On the technology side you have broadband penetration
throughout the workplace and at roughly 35-percent of U.S. households.
Broadband connectivity, said McCormick, “is the big thing
driving the Net today. Broadband’s importance to the Internet
is what cable hookups were to cable operators in the early 80s.”
According to PWC findings, the average broadband
user is spending 12.5 hours per week online and 75-percent of households
with incomes over $150,000 a year have broadband connections. Yet
Internet advertising today is just 3-percent to 4-percent of the
overall advertising pie.
According to McCormick and PWC data, when you have
broadband usage up 58-percent in one year, nearly two-thirds of
mainstream advertisers (63-percent) said the adoption of broadband
connections would encourage them to increase their advertising spend
in the year ahead.
Audience Measurement
Biggest thing today is behavioral targeting. Thanks
to Internet advertising, you have a highly measurable medium and
no longer does the old adage apply that “50-percent of advertising
dollars are wasted.”
McCormick outlined three discrete types of advertising
via the Web:
- Display – which is designed
to influence audience behavior
- Direct Response – which
encourages immediate buying
- Search – like the Yellow
pages. Respondent already wants to buy, just needs to find out
where.
Each form of Web advertising is powerful and highly
measurable, but advertisers and their agencies need to assess carefully
their objectives before launching a campaign. You can't expect a
single campaign to accomplish all three objectives, McCormick noted.
“Accountability of the Internet is second
to none. No other medium can match its ‘get what you pay for’
accountability in this Sarbanes ROI era.”
Culture
More and more you’re seeing that buyers, creators
and sellers of Internet advertising are those who’ve grown
up with the medium, or at least spent much of their working life
with this medium. “It’s a lot easier to sell the medium
to those who live it and use it. Yong professionals in media today.

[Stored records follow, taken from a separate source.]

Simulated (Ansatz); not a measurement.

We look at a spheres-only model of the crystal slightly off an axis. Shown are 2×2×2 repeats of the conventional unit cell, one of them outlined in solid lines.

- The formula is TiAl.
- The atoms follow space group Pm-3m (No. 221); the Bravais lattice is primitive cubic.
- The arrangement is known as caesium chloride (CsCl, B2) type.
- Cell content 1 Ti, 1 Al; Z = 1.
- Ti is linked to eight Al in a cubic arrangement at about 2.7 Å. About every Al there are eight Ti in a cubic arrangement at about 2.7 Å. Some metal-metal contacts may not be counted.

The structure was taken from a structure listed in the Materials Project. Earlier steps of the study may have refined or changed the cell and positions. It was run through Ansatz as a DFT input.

They grew up with the Net. Went to business school with the Net.
It’s already part of their lives. It’s always a lot
easier to preach to the converted.”
Vs. Other Media
By 2007, about 20-percent of the country will have
TiVo or DVR, noted McCormick. “About 10-percent of all broadcast
commercial messages on TV will never get seen. You can bet more
and more advertisers are looking elsewhere for their spend and the
Internet is a great place to accept those dollars.” The majority
of Internet advertising is not going to migrate out of print, so
much as migrate out of television and direct mail.